ON TIME AS CURRENCY
Why Our Most Finite Asset Shapes Every Choice
If money measures what we can buy, time measures what we truly live. And unlike money, time doesn’t compound. It only moves in one direction.
I’ve felt that truth most keenly in loss. When my father died, I was only eighteen. The numbers on his balance sheet mattered less than the summers he never saw. It marked me with an awareness I couldn’t shake: life is measured less in wealth accumulated than in moments missed or lived fully.
Years later, in financial planning, I watched the same pattern in others. Clients who spent decades accumulating, only to realise they’d deferred living. Retirement parties where the guest of honour looked exhausted. Families who thought they had endless summers together, until illness or circumstance reminded them otherwise.
We plan as if time is infinite. But it isn’t.
There’s a question I often ask clients now: How many summers do you think you have left? The number is finite—forty, perhaps twenty, perhaps fewer. When you sit with it, you realise how precious time really is.
We protect money with fierce attention—budgets, forecasts, investments. Yet we spend time casually, as though there will always be more. We hand it to meetings that drain us, habits that numb us, noise that fills the hours without feeding the soul.
But time is the only currency we can’t earn back.
The truth is, money and time are always intertwined. People chase wealth thinking it will buy them time. Sometimes it does. But just as often, the pursuit consumes the very life it was meant to free.

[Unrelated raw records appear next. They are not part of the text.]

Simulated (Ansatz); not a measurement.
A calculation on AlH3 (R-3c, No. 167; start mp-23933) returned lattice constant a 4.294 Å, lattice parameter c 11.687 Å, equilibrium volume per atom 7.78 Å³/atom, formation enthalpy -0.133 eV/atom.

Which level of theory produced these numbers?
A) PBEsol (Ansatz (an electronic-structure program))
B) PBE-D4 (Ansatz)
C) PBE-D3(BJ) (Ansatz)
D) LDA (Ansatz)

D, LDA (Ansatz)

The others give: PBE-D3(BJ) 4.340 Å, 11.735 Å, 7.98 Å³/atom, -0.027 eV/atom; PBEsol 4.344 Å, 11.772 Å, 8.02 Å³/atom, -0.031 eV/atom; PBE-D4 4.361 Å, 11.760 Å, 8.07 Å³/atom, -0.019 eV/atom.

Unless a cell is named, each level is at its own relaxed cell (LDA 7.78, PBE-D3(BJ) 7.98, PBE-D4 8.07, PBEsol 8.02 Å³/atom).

The deeper work is not about maximising either, but about alignment. Using money in a way that honours time. Using time in a way that reflects what matters most.
Because when you see time as your truest currency, choices shift. The question is no longer “Can I afford this?” but “Is this how I want to spend my hours, my days, my one life?”
If you pause here for a moment—how are you spending your days? Does the way you use time reflect what you value, or what the world demands of you?
Because money may measure wealth, but time measures meaning.